Adjusted EBITDA rose 28% to ₹364 crore during the quarter. Business-to-consumer net order value (NOV) climbed 55% YoY to ₹25,732 crore, taking the annualised run rate beyond the ₹1 lakh crore mark.
According to the company, Blinkit, its fastest-growing vertical, reported a positive adjusted EBITDA of ₹4 crore in Q3FY26. Hyperpure, which supplies ingredients and kitchen essentials to restaurants, also turned profitable, posting a net profit of ₹1 crore after being loss-making until the previous quarter.
In a key leadership development, founder Deepinder Goyal stepped down as Group CEO of Eternal, stating that he seeks the freedom to pursue “significantly higher-risk” ideas that no longer align with the strategic framework of a listed entity. In a post on X addressed to shareholders, Goyal said he would continue on the board as vice chairman, subject to shareholder approval, while Blinkit CEO Albinder Dhindsa will take over as the new Group CEO, effective February 1, 2026.
Following the Q3 earnings announcement and a key leadership transition, brokerages have largely remained bullish on Eternal, citing its market leadership in both quick commerce and food delivery, and the long-term optionality in Blinkit, which many view as a generational opportunity in grocery, retail, and ecommerce disruption.
Motilal Oswal maintained its ‘Buy’ rating, noting that the food delivery business remains stable, while Blinkit offers a long-term opportunity to participate in the disruption of retail, grocery, and ecommerce. However, the brokerage cautioned that while food delivery growth is recovering, the pace of normalisation remains gradual. It also expects the recent EBITDA relief in Blinkit to be short-lived, as competitive intensity in quick commerce re-accelerates.
On the leadership transition, Motilal Oswal said the CEO change appears orderly, though the division of responsibilities between management and the board remains unclear at this stage. “While we believe day-to-day execution is unlikely to be disrupted, the change does introduce some uncertainty to the business,” it said.

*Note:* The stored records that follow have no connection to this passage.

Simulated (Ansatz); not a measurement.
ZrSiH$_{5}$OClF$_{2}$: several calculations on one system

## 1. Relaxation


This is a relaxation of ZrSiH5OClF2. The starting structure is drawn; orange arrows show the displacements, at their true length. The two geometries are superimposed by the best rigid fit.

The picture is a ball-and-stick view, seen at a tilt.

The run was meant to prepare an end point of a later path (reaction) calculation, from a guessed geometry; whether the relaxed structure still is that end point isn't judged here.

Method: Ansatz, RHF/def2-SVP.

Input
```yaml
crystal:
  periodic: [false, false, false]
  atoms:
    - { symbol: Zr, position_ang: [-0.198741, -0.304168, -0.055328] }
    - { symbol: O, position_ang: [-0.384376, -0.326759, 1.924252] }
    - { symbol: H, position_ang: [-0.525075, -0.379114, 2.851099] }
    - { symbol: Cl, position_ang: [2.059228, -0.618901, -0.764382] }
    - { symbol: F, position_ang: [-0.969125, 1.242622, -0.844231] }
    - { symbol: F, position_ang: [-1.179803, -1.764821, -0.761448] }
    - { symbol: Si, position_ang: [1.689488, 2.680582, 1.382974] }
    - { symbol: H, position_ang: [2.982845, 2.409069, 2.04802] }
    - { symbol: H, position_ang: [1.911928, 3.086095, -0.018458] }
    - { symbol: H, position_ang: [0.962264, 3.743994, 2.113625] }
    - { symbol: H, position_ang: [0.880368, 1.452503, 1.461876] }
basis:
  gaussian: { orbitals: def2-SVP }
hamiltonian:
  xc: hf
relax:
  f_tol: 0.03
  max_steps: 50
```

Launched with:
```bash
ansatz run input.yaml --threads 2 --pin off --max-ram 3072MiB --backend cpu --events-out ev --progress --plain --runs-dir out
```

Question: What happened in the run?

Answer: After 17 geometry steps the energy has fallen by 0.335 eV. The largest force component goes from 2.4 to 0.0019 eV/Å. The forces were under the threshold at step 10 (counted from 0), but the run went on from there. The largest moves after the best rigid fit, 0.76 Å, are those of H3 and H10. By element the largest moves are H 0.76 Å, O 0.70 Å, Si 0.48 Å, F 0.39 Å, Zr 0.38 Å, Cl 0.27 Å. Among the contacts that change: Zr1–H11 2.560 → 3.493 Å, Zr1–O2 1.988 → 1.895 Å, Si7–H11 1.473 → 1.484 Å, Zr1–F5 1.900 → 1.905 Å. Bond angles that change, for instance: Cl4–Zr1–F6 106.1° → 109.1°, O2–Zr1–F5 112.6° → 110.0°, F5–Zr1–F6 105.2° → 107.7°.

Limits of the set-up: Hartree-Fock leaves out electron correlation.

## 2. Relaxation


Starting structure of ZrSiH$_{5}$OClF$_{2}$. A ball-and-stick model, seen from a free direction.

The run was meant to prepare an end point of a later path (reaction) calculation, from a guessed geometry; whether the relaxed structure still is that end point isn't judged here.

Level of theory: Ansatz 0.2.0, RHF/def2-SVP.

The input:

JM Financial reiterated its ‘Buy’ rating on Eternal, with an unchanged target price of ₹400. The brokerage broadly maintained its net order value (NOV) and EBITDA estimates for Zomato’s food delivery business, while trimming FY27-FY28 estimates by 5-6% to account for sustained competitive intensity over the medium term. At the same time, JM Financial raised Blinkit’s margin estimates by 20-45 basis points over FY26-FY28, citing better-than-expected operating leverage in Q3FY26.
For Hyperpure, JM Financial increased revenue estimates by 6-25% and raised adjusted EBITDA margin assumptions by 35-196 basis points, in line with management’s medium-term guidance. On the leadership change, the brokerage said the transition is expected to be smooth, as it elevates a leader with a proven track record of scaling a business that now represents the cornerstone of Eternal’s future growth.
Emkay Global also retained its ‘Buy’ rating but cut its target price by around 14% to ₹370, from ₹430 earlier. The brokerage said Q3FY26 results surprised positively on profitability, though NOV growth fell short of expectations, rising 13.9% quarter-on-quarter versus the Street estimate of 18.9%. Food delivery performance was broadly in line with expectations.
Emkay noted that Blinkit prioritised profitability over growth during the quarter and reiterated its view that during a “land-grab” phase, companies should focus on market share over near-term margins to build scale that can be monetised over time. While the brokerage acknowledged that quick commerce can be highly profitable at scale and that Blinkit’s execution remains strong, it expects competitive intensity in the segment to intensify, potentially slowing margin expansion.